Love never fails. But where there are prophecies, they will cease; where there are tongues, they will be stilled; where there is knowledge, it will pass away. For we know in part and we prophesy in part, but when completeness comes, what is in part disappears.  When I was a child, I talked like a child, I thought like a child, I reasoned like a child. When I became a man, I put the ways of childhood behind me. For now we see only a reflection as in a mirror; then we shall see face to face. Now I know in part; then I shall know fully, even as I am fully known.

And now these three remain: faith, hope and love. But the greatest of these is love.



Prayer & Reflection
 
Loving Father, Lord Jesus, Holy Spirit, thank you for the freedom that you give us to make our own choices, and that you are so willing to forgive us, and so eager to see us come to our senses and return to you that you run to us even while we are still a long way off.

Loving God, help us to come to our senses, help us repent – change our minds, think again – and return to you. We are sorry for the times we have abandoned you, and wasted the blessings you want to bestow on us and the gifts you have lovingly given to us.

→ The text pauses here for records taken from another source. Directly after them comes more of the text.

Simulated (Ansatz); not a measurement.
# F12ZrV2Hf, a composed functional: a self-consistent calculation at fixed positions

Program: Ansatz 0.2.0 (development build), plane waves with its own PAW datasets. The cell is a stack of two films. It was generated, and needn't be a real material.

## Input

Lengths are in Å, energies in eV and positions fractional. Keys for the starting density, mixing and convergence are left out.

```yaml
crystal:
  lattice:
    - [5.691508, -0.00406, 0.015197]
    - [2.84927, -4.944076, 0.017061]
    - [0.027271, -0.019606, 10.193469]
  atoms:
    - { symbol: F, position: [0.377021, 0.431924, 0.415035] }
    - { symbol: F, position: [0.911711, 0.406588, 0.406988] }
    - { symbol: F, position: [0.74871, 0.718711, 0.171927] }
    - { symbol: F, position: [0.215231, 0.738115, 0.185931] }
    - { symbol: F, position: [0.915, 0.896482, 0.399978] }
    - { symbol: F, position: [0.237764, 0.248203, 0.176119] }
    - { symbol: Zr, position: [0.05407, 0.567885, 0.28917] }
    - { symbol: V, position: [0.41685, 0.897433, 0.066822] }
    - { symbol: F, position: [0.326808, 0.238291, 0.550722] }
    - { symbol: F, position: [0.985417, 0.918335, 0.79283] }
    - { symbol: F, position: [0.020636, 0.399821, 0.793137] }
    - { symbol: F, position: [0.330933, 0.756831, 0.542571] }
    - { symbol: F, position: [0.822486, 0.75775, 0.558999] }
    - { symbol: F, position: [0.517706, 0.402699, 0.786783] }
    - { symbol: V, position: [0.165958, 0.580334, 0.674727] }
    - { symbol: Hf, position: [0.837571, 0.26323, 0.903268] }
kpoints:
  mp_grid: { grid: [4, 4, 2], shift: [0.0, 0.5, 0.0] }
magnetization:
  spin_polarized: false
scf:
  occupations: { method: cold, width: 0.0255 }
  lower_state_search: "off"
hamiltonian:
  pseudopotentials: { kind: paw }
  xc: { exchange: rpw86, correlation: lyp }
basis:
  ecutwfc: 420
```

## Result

Forgive us, O God, for the times we have hurt other people, or settled for unforgiveness and hardened our hearts. Help us to treat one another with love and compassion and forgiveness, even if they hurt us, and aren’t sorry and don’t deserve it. For we know we don’t deserve your love and mercy and forgiveness either, but you give it all to us anyway. Thank you, Father. Amen.



 
Questions to Consider
1) What are the things that strike you most about this ‘parable of the loving Father’? Is there a particular verse that really grips you? If so, why?
2) Is there an area of your own life where you feel guilty because you know you have wronged God, and perhaps another person? Spend some time reflecting on the situation, and in the light of this parable, about what you can do about it.
3) Sometime in life there is nothing we can do but talk to God, pray that He would help, and then trust God for the outcome. If we believe in God, and submit to His will, we must surely trust Him. What do you need to trust God with today?
4) In the reading from 1 Corinthians, Paul, who wrote the letters to the early church at Corinth, sets out the kind of behaviours that a loving person exhibits. Anything particularly challenging to you in that list?